Putting suicide prevention and Mental Health first in Local Government.
Patrick has been an Alliance Party Councillor for the Rowallane ward since 2014. He was re-elected to Newry, Mourne and Down District Council in May this year and his first motion to Council in the new term was about suicide prevention.
Last month I tabled a motion at June’s Council meeting calling on Newry, Mourne and Down Council to do more to tackle suicide and address poor mental health across the district. The motion was referred to a committee and passed unanimously by all elected representatives on the 17th June. The full wording of the motion is at the bottom of this post, but to summarise it will do four things.
- Adopt a 'suicide down to zero' approach to tackling suicide prevention, meaning the Council strives towards the goal of having zero suicides across the District.
- Establishing a suicide prevention working group to plan how this target can be met.
- Calling on the Department of Health to implement the Protect Life 2 strategy, which would see much more funding for mental health services in NI.
- Setting up a small grants scheme for community/voluntary groups working in suicide prevention and mental health. More information about these grants can be found here -
My reason for bringing this motion is that Northern Ireland is in the grips of a suicide and mental health crisis, exacerbated by a perfect storm of austerity cuts and political failure.
More people have died by suicide (over 4500) since the Good Friday Agreement, than died as a result of the Troubles.

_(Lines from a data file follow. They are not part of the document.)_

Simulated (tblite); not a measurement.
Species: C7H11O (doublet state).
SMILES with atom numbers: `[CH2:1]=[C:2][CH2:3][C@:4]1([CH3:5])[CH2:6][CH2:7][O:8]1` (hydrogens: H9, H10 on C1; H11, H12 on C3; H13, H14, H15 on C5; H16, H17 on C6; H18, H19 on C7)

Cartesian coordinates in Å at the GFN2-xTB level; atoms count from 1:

Parts of this district have had some of the highest rates of suicide in the UK and our District experiences the highest number of suicides of any area outside Belfast.
We have a 25% higher rate of poor mental than the rest of the UK, yet we spend far less per capita on mental health services.
NHS England spends approximately 12% of its annual budget on these services, yet the Department of Health in NI spends just 7%. Part of the reason the problem is worse here is the intergenerational trauma inherited from the conflict, with evidence showing the correlation between higher rates of poor mental health and living in a post-conflict society, particularly amongst young people.
We are also facing one of the biggest challenges ever to basic wellbeing and human dignity for the most vulnerable in society in the form of welfare reform. Insidious Tory-imposed cuts to social support have been credited, in a peer reviewed study, with the preventable deaths of over 120,000 people across the UK since the beginning of austerity in 2010.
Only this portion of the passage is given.